The topic of those pesky tiles resurfaced in early December at Kinoshita’s home in the Sai Kung countryside. At a bend in a leafy lane off Hiram’s Highway, a red gate opens up to a two-story house facing a sheltered bay designed by the Canadian-Japanese architect. “The original façade was intended to be aluminum,” he recalls. “Tiles were an alternate, but its tender came in much lower. HKLand just paid the highest ever in the city for a plot to build Jardine House. We understood why they went for the cheaper option. A few years later, when the tiles started falling off, we replaced them with aluminum sheets.” He smiled: “By then, they could well afford them!”

Going up

Image from ground level looking up at office building with round windows.

Jardine House (P&T).

For Kinoshita, architecture is not about concept. Rather, it is finding a solution for a problem in a logical, economical way. In the case of Jardine House, it was how to build the city’s tallest building in 1973 as quickly as possible, in order to make money as soon as possible from tenants in the grade A office tower. As usual, commerce rules in Hong Kong—and the city is never ashamed to admit it. The icing on the cake is that Jardine House also happens to be iconic in no small part because of its circular windows.

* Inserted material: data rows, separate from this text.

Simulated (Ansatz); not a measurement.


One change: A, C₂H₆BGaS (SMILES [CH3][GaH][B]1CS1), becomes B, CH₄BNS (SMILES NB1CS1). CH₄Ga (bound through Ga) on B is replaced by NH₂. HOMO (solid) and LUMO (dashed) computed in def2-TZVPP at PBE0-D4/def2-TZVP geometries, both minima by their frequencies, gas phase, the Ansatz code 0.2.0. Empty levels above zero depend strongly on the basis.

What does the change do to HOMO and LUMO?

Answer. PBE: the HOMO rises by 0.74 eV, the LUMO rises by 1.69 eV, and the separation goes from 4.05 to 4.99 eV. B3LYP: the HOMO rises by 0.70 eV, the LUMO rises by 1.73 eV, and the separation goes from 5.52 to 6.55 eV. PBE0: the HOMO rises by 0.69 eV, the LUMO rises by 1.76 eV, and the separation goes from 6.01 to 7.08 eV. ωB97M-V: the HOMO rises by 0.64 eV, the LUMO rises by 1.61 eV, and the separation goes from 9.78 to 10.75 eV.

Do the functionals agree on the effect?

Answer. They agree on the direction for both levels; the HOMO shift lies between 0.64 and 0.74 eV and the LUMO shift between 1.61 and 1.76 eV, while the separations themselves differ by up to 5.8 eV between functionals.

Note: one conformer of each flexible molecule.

“The best solution was caissons, but that was rejected in favour of piles,” recalls Kinoshita. “The building had to be as light for the least amount of issues when it settles on the newly reclaimed land. We came up with the idea of a light shell—like a lobster shell—for the façade. And of course we needed windows, for additional lightness in the concrete. One weekend when I was working on the elevations at home, my wife saw them. She criticized that they were boring, suggesting round windows instead. Our HKLand client Henry Keswick agreed.”

Rationality may appear inevitable when it is a perfect storm of inspiration, site, client, budget, user and luck. Kinoshita’s modernist approach combining concrete, glass and steel at a time when Central was awash in Victorian architecture may be partly attributed to the teachings of John Russell at The University of Manitoba (UM). Russell himself trained at the Illinois Institute of Technology—at the time it was Mies-led—and whose style is exemplified by the building that bears his name at the faculty where he was Dean for decades.

Winnipeg warmth

Sepia tone image of James Kinoshita drawing.

James Kinoshita in 1962 (courtesy of James Kinoshita).

“Dean Russell was a real gentleman,” recalls Kinoshita, noting that the late professor taught him colour and art history. During those years, the architecture studio was housed in a string of huts—think large tents—along the Red River. For the Vancouver native, keeping his fingers nimble enough to wield a pencil during cold Prairie winters yields bittersweet memories. Returning to the welcome warmth of Tache Hall where he resided for five years was much appreciated at the end of every day. And all his hard work paid off. When Kinoshita graduated in 1956, he was a gold medallist with scholarships to both Harvard and MIT. “I chose MIT because Dean Russell and professor Roy Sellors—who taught building construction—both highly recommended it, being MIT grads themselves.”

It was at UM where Kinoshita met interior design student and Hong Kong native Lana Cheung, herself also a gold medallist. After completing graduate studies and a stint of work in the States, he flew to Hong Kong to make Cheung his bride in 1961. The same year, he began working for established local practice P&T on the Hilton Hotel and remained with the firm until retiring in 1988. Though demolished in 1996 to make way for Cheung Kong Centre, the Hilton is fondly remembered as an American challenger to Mandarin Oriental (originally The Mandarin) further down the hill.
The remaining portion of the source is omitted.